Money matters in public education. It helps to improve educational opportunities and can lead to resource allocation that is more equal. Indeed, when states commit to financially investing in public education, students are more likely to better perform academically while in school and they are more likely later on in life to earn higher wages in the workforce (Baker et al., 2018). Yet, the way current education systems are set up in many states allows funding disparities to persist across school communities (Leachman, 2019). Public school districts, particularly those that have a student population that is primarily low-income, are consistently underfunded, and many school districts across the U.S., almost a third, are spending more money on districts serving wealthier students (Farrie, Kim, & Sciarra, 2019). Indeed, as Darling-Hammond (2019) states, “Public schools in the United States are among the most inequitably funded of any in the industrialized world” (p. 1). Moreover, as public school enrollment continues to rise, demographics shift, and income inequality and segregation persists (see Chapter 2), states are finding it harder to fund schools and their students’ needs and the funding decisions being made primarily at the local level can exacerbate these existent school inequities (Leachman, 2019). And while race may not be explicitly discussed in issues such as local control, resource redistribution, and how to effectively expend resources, it undergirds all of these issues (Ryan, 1999). Further, when states decide to change their school funding formulas and less money is allocated to districts, it becomes increasingly challenging for schools to address needs like overcrowded classrooms, teacher quality, or improving student outcomes (Leachman & Figueroa, 2019).

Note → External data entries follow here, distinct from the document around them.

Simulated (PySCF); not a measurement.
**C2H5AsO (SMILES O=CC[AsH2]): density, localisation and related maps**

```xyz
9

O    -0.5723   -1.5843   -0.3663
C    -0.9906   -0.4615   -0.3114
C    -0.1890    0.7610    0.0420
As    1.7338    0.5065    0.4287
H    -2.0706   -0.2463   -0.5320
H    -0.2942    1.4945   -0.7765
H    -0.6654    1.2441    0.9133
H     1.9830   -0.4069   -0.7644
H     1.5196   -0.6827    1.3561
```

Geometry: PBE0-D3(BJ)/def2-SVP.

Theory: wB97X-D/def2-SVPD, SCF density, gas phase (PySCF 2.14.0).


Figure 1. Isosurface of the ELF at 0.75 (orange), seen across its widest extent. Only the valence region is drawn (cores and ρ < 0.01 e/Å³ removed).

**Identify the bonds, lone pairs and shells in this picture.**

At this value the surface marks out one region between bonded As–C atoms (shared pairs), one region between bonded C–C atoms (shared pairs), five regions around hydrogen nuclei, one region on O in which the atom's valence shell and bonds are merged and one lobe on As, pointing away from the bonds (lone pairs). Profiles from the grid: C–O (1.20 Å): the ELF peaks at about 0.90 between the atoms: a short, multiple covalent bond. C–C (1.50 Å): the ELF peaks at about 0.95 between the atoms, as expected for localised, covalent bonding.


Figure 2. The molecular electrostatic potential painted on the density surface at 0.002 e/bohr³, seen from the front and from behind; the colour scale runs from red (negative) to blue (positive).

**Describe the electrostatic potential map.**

School leaders are in the difficult position of trying to navigate the budgetary constraints placed on them by state policy makers’ decisions on how to fund public schools. A recent survey conducted by Education Week shows that school administrators feel that their “budgets are being squeezed between political pressures with amounts dictated by outdated spending mandates and a cash flow that is insufficient and unpredictable,” which in turn, makes it very difficult for them to engage in any forward budget planning and has even led to some districts going through their savings (Burnette, 2019b, p. 3). Additionally, a recent report showed that some states are not even providing the state aid that is required of them under their own funding formulas (Farrie et al., 2019). In response, teachers have protested and gone on strike across the nation and lawsuits have mounted to challenge systems that are inadequately and unfairly funding public schools.

In the 2015-16 school year, the U.S. spent approximately $12,000 per student on public education, $706 billion total, of which only 8% came from federal sources, which is primarily for students with special needs and low-income students (Farrie et al., 2019; McFarland et al., 2019). While approximately the same percentage of education revenue comes from state (47%) and local sources (45%), we are seeing a growth in the contribution of local sources to total revenues, increasing by almost 30% from 2000-16 (McFarland et al., 2019). As we look at the status of education funding nationwide, according to recent research by the Center on Budget and Policy Priorities, state and local funding in 22 states plus the District of Columbia remains below pre-2008 Great Recession levels. In the 2017 school year, state and local funding was at least 10% below pre-Great Recession levels in seven states. In Florida and Arizona, where the deepest education cuts have occurred, funding was down by over 22 % (Leachman, 2019). As states continue to cut funding for public education, operational costs (e.g., transportation and facilities, staffing, salaries/benefits, and student costs) continue to rise as the need for special services to support a growing diverse student population (see Chapter 2, e.g., more English learners, students with disabilities, low-income students) also increases (Burnette, 2019a). Further, as schools rely heavily on local revenues to operate, unsurprisingly schools remain woefully unequal by income and race. Moreover, school and district leaders worry that if another recession occurs, the effects may be even worse for their districts than they were following the 2008 Great Recession (Burnette, 2019b).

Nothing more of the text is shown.